Tuesday, June 1, 2010

Crude Oil Trades Near $74 on Concern China’s Growth Is Slowing

June 1 (Bloomberg) -- Crude oil was little changed near $74 a barrel in New York on renewed concern over growth prospects after China, the world’s second-largest energy consumer, showed signs its expansion may moderate.

Oil erased gains of as much as 1.6 percent after the Federation of Logistics and Purchasing reported China’s Purchasing Managers’ Index fell to 53.9 from 55.7 in April. The dollar also strengthened against the euro, damping investor appetite for riskier assets such as commodities.

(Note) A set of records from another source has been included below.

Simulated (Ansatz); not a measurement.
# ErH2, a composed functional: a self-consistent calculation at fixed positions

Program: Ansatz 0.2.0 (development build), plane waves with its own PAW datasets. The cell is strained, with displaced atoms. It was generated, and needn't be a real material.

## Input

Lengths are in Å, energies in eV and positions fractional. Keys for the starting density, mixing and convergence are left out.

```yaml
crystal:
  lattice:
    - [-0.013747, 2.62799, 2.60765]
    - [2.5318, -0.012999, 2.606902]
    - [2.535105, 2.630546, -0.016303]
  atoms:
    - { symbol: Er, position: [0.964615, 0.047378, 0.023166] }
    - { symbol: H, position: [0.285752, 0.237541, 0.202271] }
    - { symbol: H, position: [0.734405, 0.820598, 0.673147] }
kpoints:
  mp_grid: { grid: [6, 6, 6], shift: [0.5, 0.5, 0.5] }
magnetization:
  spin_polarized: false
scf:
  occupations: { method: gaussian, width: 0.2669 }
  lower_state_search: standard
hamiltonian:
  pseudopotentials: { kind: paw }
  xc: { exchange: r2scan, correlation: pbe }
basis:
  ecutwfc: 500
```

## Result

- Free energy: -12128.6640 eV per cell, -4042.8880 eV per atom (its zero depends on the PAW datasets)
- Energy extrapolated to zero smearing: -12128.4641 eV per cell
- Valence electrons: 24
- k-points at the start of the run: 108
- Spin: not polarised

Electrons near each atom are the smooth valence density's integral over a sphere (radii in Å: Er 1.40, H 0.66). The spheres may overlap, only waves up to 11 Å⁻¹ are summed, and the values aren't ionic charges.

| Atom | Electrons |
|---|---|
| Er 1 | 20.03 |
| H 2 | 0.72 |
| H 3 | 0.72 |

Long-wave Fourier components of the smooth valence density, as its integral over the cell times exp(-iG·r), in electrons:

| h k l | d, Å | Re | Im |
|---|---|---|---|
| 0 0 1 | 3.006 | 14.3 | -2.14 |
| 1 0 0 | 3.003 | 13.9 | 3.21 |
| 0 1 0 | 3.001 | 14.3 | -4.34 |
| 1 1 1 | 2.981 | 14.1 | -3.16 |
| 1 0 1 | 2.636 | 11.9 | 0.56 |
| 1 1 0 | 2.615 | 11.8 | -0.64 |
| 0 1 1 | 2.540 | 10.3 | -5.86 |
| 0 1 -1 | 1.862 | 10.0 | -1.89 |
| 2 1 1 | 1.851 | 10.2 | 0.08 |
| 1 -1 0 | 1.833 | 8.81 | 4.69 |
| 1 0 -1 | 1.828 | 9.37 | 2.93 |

“After the sharp rebound from $65, a lot of selling interest in coming into the market,” said Ken Hasegawa, a commodity derivative sales manager at Newedge in Tokyo. “China’s PMI has declined. It’s very hard for the market to go higher under these circumstances.”

Crude oil for July delivery was at $73.84 a barrel, down 13 cents, in electronic trading on the New York Mercantile Exchange at 12:33 p.m. Singapore time. Earlier the contract advanced as much as $1.20 to $75.17. Futures fell 14 percent in May, the biggest monthly drop since December 2008.

Floor trading was closed yesterday for the Memorial Day holiday and electronic trades will be booked today for settlement purposes.

China’s manufacturing index fell short of a median 54.5 estimate from 18 economists surveyed by Bloomberg News. Readings above 50 indicate an expansion. A separate index, released today by HSBC Holdings Plc and Markit Economics, fell to 52.7 in May, the lowest since June 2009.

The euro extended its longest monthly decline against the dollar in 10 years on concern Europe’s efforts to reduce budget deficits will stall the region’s economic growth. The 16-nation currency slipped to $1.2263 at 12:27 p.m. in Singapore, from $1.2306 yesterday in New York.

U.S. Economy

Oil earlier rose after Federal Reserve Bank of Chicago President Charles Evans said yesterday growth in the U.S. economy, the world’s biggest, will continue.

Reports this week will probably show U.S. payrolls increased in May while factories continued to expand. Gains in manufacturing may be accompanied by a rebound among service industries, which make up about 90 percent of the economy, based on a Bloomberg News survey of economists.

“There is more of an optimistic feel toward the economy starting to creep in, particularly in the U.S.,” said Jonathan Barratt, managing director at Commodity Broking Services Pty in Sydney. “People are starting to buy up, or looking to buy, because some of these commodities are cheap. Summer drive time is always a key.”

Memorial Day

U.S. gasoline demand peaks June through August. An estimated 28 million people were expected to be taking road trips in the U.S. over the three-day Memorial Day weekend, according to AAA, the country’s biggest motoring organization. That’s up 5.8 percent from last year, the first increase since 2005.

Gasoline stockpiles declined for a third week last week to 221.6 million barrels, 5.8 percent above the five-year average level, the Energy Department said May 26.

Brent crude oil for July settlement was at $74.10 a barrel on the London-based ICE Future Europe exchange, down 55 cents, at 12:25 p.m. Singapore time. Earlier, the contract rose as much as 25 cents and lost up to 61 cents.